1377 Ibn Khaldun writes in Muqaddimah that humans developed from monkeys.

1809 Jean-Baptiste Lamarck proposes a theory of evolution of species.

1858 Alfred Russel Wallace and Charles Darwin suggest a theory of evolution by means of natural selection.

A Persian scholar born in Baghdad in 1201, during the Golden Age of Islam, Nazir al-Din al-Tusi was a poet, philosopher, mathematician, and astronomer, and one of the first to propose a system of evolution. He suggested that the Universe had once comprised identical elements that had gradually drifted apart, with some becoming minerals and others, changing more quickly, developing into plants and animals.

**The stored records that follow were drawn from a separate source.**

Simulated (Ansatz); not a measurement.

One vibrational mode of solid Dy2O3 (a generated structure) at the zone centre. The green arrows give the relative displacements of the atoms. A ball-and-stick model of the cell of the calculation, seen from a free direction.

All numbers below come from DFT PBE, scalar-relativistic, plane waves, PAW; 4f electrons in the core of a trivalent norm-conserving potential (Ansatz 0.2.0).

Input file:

In Akhlaq-i-Nasri, al-Tusi’s work on ethics, he set out a hierarchy of life forms, in which animals were higher than plants and humans were higher than other animals. He regarded the conscious will of animals as a step towards the consciousness of humans. Animals are able to move consciously to search for food, and can learn new things. In this ability to learn, al-Tusi saw an ability to reason: “The trained horse or hunting falcon is at a higher point of development in the animal world,” he said, adding, “The first steps of human perfection begin from here.” Al-Tusi believed that organisms changed over time, seeing in that change a progression towards perfection. He thought of humans as being on a “middle step of the evolutionary stairway”, potentially able by means of their will to reach a higher developmental level. He was the first to suggest that not only do organisms change over time, but that the whole range of life has evolved from a time when there was no life at all.

"The organisms that can gain the new features faster are more variable. As a result, they gain advantages over other creatures."